Friday, April 4, 2008

Calling occupants of interstellar craft


I missed the hippy era. I was too young. Looking back at that time, many people certainly looked ridiculous. But then I listen to the messages of peace and love and I wonder what happened to it all. There was this huge belief in our own potential, that we could live together in happiness. And then, later, while some countries were trying to get to space to piss other countries off and find new ways of blowing the shit out of each other, huge numbers of people in those countries were dreaming of what we would find - that someone would hear a message of friendship and love and make contact to help make our world, our selves, better.

It was about hope.

I was listening to Leonard Nimoy's (yes, Spock) album 'Highly Illogical' the other day and some of the hopes in it are wonderful. By the way, if anyone can recommend some albums from that time filled with positivity and hope, I'd love to hear about them.

I wonder what went wrong. Few people, few children, seem to look to the stars any more. They're too busy worrying about their careers, about making rich people even more rich. As ridiculous as some hippies looked, and it did look like some of them didn't wash, I can't help feeling they were on to something.

5 comments:

Andy Latham said...

Did you know America's hopes of getting to the moon in the 60s were paid for by everyone in the country being taxed an extra 50 cents a year.

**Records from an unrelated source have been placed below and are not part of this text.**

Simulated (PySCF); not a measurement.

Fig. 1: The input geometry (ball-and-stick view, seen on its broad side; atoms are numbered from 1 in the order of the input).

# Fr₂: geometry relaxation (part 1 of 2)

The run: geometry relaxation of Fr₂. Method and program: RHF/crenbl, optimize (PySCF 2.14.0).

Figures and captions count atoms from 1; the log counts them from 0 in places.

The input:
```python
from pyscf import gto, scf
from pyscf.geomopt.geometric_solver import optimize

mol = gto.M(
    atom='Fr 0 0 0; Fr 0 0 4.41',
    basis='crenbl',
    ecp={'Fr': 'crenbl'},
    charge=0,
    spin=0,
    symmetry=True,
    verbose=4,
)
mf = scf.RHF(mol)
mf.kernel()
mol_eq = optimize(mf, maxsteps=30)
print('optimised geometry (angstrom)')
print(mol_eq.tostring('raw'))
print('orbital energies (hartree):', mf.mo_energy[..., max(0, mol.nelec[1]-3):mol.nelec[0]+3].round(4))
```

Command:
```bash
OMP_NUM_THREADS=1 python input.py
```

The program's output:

50 cents! The human race left the planet and reached the moon for 50 cents! If you tried to add that much to people's taxes today everyone would be up in arms. Imagine what we could do with that 50 cents using today's technology. I'd be quite willing to pay an extra £50 a year if it was used for a similar purpose. Alright, back in the 60s the space race only got the funding becuase of the military implications, but are we really that unwilling to do things today just because we can?

People are fundamentally greedy. It's a built in thing that has stayed with us through evolution. It takes a strong mind or strong influences to change it. Your average Joe on the street doesn't want to pay to go back to the moon because they won't be the ones to go. They don't directly benefit. They don't care if it lets the human race move forward as a whole.

Actually, come to think of it, why is the world becomming more divided when things like the internet are supposedly bringing us closer together? It's only ever when there's a war on that we stick together, help one another and do things for the greater good. Is that because we truly want to look after each other or because we like to gang up on a common enemy?

Unknown said...

I kind of agree with you. There really is little in my generation besides tragedies and pathetic "celebrities" to be held as a milestone. I have been working my way backwards in literature / music / etc. and I believe you are correct when you say there was more of a genuine, natural concern for things that now feel optimized and uncomfortable at best. I think the Internet is a big instigator in all of this too; I feel like that hope and fantasy is being channeled into forums and lost in digital translation.

But at least some content feels genuine (i.e. your blog)

Toole said...

we starve look at one another short of breath walking proudly in our winter coats wearing smells from laboratories facing a dying nation of moving paper fantasies listening to the new born lies with supreme visions of lonely tunes.

somewhere inside something there is a rush of greatness who knows what lies in front of our lives i fashion my future on films in space. silence tells me secretely, everything. everything.

Craig said...

I know what you mean. I can't watch, read, or listen to world news without hearing some new thing that makes the world a worse place. There is still hope, and people working for positive change, but they seem to be a minority.

Adam H said...

"Few people, few children, seem to look to the stars any more."

As if you could see them through the orange haze of light pollution...even if you could it wouldn't matter. The feeling of looking at stars can't be turned for profit or capitalized on...for now..so it therefore isn't important. So forget your stars!Money, status, & big tvs! Now -thats- dreamy!